Movement and Interactions: Acids and Alkalis — AQA Combined Science: Synergy
This topic covers reactions of acids, making salts, energy changes in reactions, the pH scale and neutralisation.
Reactions of acids
Acids react in predictable ways:
- acid + metal → salt + hydrogen
- acid + base (metal oxide/hydroxide) → salt + water (neutralisation)
- acid + metal carbonate → salt + water + carbon dioxide
The salt depends on the acid: hydrochloric → chlorides, sulfuric → sulfates, nitric → nitrates. Test hydrogen with a lighted splint (squeaky pop) and carbon dioxide with limewater (turns cloudy).
Making salts
A soluble salt can be made from an acid and an insoluble base (e.g. copper oxide + sulfuric acid → copper sulfate):
- Add excess base to warm acid until no more reacts.

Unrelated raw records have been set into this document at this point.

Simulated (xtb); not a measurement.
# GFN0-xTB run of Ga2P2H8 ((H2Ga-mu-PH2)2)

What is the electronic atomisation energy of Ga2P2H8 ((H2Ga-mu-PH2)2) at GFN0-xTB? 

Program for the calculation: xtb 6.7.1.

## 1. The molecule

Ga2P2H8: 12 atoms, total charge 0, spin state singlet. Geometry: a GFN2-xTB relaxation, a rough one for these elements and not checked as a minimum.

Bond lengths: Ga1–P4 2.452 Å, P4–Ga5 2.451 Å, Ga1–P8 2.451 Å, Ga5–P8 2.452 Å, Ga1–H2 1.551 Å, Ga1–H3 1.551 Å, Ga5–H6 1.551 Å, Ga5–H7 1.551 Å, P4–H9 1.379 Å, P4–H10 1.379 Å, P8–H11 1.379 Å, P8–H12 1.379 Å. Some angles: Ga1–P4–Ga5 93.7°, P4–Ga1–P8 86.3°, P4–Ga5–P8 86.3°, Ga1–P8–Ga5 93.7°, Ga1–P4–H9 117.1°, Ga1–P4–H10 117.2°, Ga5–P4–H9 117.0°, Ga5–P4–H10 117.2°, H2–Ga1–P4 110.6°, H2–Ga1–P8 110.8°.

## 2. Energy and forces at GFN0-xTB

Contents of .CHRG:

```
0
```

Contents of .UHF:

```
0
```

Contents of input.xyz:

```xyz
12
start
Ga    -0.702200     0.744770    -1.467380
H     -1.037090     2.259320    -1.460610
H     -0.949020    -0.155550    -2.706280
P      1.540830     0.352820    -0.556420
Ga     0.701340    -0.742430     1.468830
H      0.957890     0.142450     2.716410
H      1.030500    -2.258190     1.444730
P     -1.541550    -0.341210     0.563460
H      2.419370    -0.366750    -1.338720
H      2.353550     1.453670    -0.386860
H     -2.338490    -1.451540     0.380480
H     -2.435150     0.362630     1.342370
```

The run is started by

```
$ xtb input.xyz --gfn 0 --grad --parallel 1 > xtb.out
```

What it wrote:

- Filter off the excess solid.
- Crystallise the solution and leave the crystals to dry.
Required practical: preparing a pure, dry sample of a soluble salt.
Energy changes in reactions
- Exothermic reactions transfer energy to the surroundings (temperature rises) — e.g. neutralisation, combustion, many displacement reactions.
- Endothermic reactions take in energy (temperature falls) — e.g. some dissolving and thermal decomposition.
Required practical: measuring temperature changes during reactions such as neutralisation or displacement.
The pH scale and neutralisation
The pH scale (0–14) measures acidity/alkalinity, using universal indicator or a pH probe.
- pH < 7 acidic (produces H⁺ ions); pH 7 neutral; pH > 7 alkaline (produces OH⁻ ions).
- Neutralisation: H⁺ + OH⁻ → H₂O.
Strong and weak acids (Higher Tier)
- Strong acids (hydrochloric, sulfuric, nitric) are fully ionised in water.
- Weak acids (ethanoic, citric, carbonic) are only partially ionised.
- As pH decreases by one unit, the H⁺ concentration increases tenfold.
- Strength (degree of ionisation) is different from concentration (amount dissolved).
Exam tips
- Learn the three general acid reaction patterns and match acids to their salts.
- Know the salt-preparation method steps and the gas tests.
- Define exothermic (temperature rises) and endothermic (temperature falls).
- Distinguish strong/weak (ionisation) from concentrated/dilute (amount dissolved).